You are viewing a plain text version of this content. The canonical link for it is here.
Posted to dev@xalan.apache.org by Aliger Martin <XA...@cs.felk.cvut.cz> on 2000/03/26 12:07:08 UTC
processing large XML
Hi,
I try to use Xalan for XML->XML transformation. It's good for small
inputs, but I also need handle larger ones (up to 500MB) even in poor
machines (12MB+windowze)...
Problem:
I try this: run java Xalan 0.20 on my Linux and SUN JDK 1.2.2
Program: SimpleTransform,SAX,DOMParser+SimpleTransform
Inputs: standard XSL, no problem
XML (2kB,20kB,1MB,20MB), content is still simillar
(only <a>1</a> and <b>2</b>
Result: on smaller ones is everything fine
on 20MB JVM produces SEGMENTATION FAULT
Is this error in JDK or in Xalan? (I hope it isn't my program :-)
Could somebody could help ?
With regards
Martin Aliger
PS: I place everything somewhere in http://cs.felk.cvut.cz/~xaliger
Re: processing large XML
Posted by Aliger Martin <XA...@cs.felk.cvut.cz>.
> Yes, the problem is: a template may select any node of the whole document
> (e.g. <xsl:apply-templates select="//[@attr=$var]"/> A Mathematician may find
> a rule to recognize one-pass-stylesheets, but as far as I know all XSL
> processors fetch the whole document into memory.
>
> Saxon seems to be the most 'sophisticated' free processor. The preview tag
> tells the processor, you don't select the children of another preview element.
> But I am afraid, if you can't split the document, the preview tag will not
> help you :-(.
>
> The summary - if you implement a one pass processor, you will become
> the hero of heroes!
>
> We are looking forward to see your xalan one-pass extentions :-).
:)))))))))) Thanks. I try to handle this problem. Somehow. I have to. But
don;t know if XSL processor is the good way.

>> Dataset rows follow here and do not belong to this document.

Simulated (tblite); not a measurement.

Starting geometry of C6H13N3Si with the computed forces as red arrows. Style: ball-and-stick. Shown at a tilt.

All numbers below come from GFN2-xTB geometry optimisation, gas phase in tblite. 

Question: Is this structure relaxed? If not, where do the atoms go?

Bye - I try something. And if it works - maybe I could commit it as xalan
extension :-). I havn't much practice in commiting to free-projects, but
this could be good opportunity, couldn't it? :-)))
I know that is impossible to handle everything by one-pass-processor. But
some "reasonable" subset ... For example only such XSLs wich have
templates only on form with apply-templates select="name". And no
reordering, of course.
It;s pretty late (2:20) - go to bed. morning ....
MSK ALIK
Re: processing large XML
Posted by Edwin Glaser <ed...@pannenleiter.de>.
Hello,
You wrote:
> Is realy neccessary to have every node in memory? I dont think so. I will
> be happy, if some limited transformations (no reordering) could be done
> with one seqential pass. But I still need some advanced features on
> smaller files (sorting,reordering,...). And testing where is small/large
> boundery is quite difficult - and you need 2 program branches...
Yes, the problem is: a template may select any node of the whole document
(e.g. <xsl:apply-templates select="//[@attr=$var]"/> A Mathematician may find
a rule to recognize one-pass-stylesheets, but as far as I know all XSL
processors fetch the whole document into memory.
Saxon seems to be the most 'sophisticated' free processor. The preview tag
tells the processor, you don't select the children of another preview element.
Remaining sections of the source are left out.